Fox News, Why Don't You Call Me Maybe?

Fox News did a hatchet job Tuesday on NRDC’s innovative proposal showing how the President can create jobs, grow the economy, slow climate change, and save lives by using the Clean Air Act to cut the dangerous carbon pollution from the nation’s power plants.

We’ve got a plan that achieves huge health and climate benefits at surprisingly low cost, that’s fair and flexible for each state and power company, that holds power bills down, and that triggers huge job-creating clean energy investments that can’t be outsourced. It’s a plan that even some power companies are praising.

Here, in brief, is our plan:

EPA would set state-specific carbon emission rates for the fossil fuel power plants in each state, through a formula that reflects the diversity of the nation’s electricity sector and fuel supplies.

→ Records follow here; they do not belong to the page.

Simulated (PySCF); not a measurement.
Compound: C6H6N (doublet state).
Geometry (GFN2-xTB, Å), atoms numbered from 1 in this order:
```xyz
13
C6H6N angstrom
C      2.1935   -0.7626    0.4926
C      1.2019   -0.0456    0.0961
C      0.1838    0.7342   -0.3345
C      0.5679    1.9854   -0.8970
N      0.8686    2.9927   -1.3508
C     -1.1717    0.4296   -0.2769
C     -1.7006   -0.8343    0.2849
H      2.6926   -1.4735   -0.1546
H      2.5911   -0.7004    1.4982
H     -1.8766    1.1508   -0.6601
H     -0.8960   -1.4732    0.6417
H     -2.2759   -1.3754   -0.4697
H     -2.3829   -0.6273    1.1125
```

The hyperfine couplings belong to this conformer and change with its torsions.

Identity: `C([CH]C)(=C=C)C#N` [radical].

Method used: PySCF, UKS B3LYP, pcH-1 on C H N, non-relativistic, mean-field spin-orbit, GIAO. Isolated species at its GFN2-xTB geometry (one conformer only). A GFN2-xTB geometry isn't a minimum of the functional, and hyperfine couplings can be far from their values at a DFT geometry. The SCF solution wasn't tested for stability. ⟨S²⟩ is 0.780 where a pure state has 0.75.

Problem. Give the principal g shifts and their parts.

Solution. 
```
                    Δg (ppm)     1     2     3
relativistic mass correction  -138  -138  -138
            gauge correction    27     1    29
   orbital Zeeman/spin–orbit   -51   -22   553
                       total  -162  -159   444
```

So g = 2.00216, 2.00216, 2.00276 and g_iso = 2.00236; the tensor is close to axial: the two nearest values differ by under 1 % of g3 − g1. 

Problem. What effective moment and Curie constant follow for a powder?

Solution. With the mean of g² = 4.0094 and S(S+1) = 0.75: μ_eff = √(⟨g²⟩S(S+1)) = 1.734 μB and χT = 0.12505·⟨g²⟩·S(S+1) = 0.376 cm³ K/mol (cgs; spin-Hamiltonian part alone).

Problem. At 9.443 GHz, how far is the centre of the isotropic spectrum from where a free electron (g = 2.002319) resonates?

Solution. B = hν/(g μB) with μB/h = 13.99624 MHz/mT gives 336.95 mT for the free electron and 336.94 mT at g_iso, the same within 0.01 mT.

Power plant owners and states would have broad flexibility to reduce emissions through a range of cost-effective options including:

  • Improving a plant’s combustion efficiency or by burning cleaner fuels.
  • Shifting generation from high-emitting to lower- or zero-emitting plants. Cleaner sources such as gas, wind and solar would earn credits that high-emitting plants could use, reducing average emissions rates overall.
  • Ramping up energy efficiency. More efficient buildings, appliances, and industries mean less electricity has to be generated to get our work done. Those electricity savings bring pollution reductions that would also count as compliance credits for by high-emitting plants.

States would have additional flexibility to adopt alternative approaches—such as those already in place in California, the Northeast states, and Colorado—as long as they are equally effective in cutting emissions.

Our plan would cut carbon pollution from America’s existing power plants 26 percent by 2020 and 34 percent by 2025, compared with 2005 levels. The cost—about $4 billion in 2020—would be far outweighed by the benefits—between $25 and $60 billion in lives saved, avoided illnesses, and reduced climate change in 2020 alone.

Our plan would also prompt investments of more than $90 billion in energy efficiency and renewable sources of energy in the next eight years. This would create jobs that can’t be shipped overseas, boost local and state economies, and move America toward a clean energy, clean air future.

But do we get a fair shake on Fox? Do we even get invited on to explain our own plan?

Nope. As Fox watchdog Media Matters noted, anchor Megyn Kelly and “Digital Politics Editor” (whatever that is) Chris Stirewalt jointly trashed our proposal without any evidence of having read it.

You wouldn’t know from Fox’s “reporting” that Congress had ever passed, and Richard Nixon had signed, the Clean Air Act – the landmark law that has protected Americans’ health and welfare for four decades. You wouldn’t know that it’s EPA’s job under that law to tackle all dangerous air pollutants, including the carbon pollution that’s driving climate change.

No, it’s all some usurpation by EPA, Obama, and, oh yes, the Supreme Court to “bypass” Congress.

You wouldn’t know that America has endured another record year of extreme weather – droughts, heatwaves, floods, and Superstorm Sandy – that scientists are connecting to carbon pollution. You wouldn’t know that power plants are America’s number one source of that carbon pollution.

You wouldn’t know that our plan is remarkably flexible, one that treats states fairly by taking into account how much they rely on coal or gas to make electricity, and that it gives power companies unprecedented flexibility in how to clean up. Kelly and her Digital Politics guru just trashed the plan as “cap and trade” – even though there’s no cap in our plan at all!

You wouldn’t know that our plan will push electricity prices down, not up. And Ms. Kelly barely mentioned that the benefits – in lives saved, asthma cases prevented, and climate change averted – hugely beat the costs … by six to 15 times!

We’ve gone out of our way to be fair and flexible.

Silly me, I thought that sounded pretty close to fair and balanced.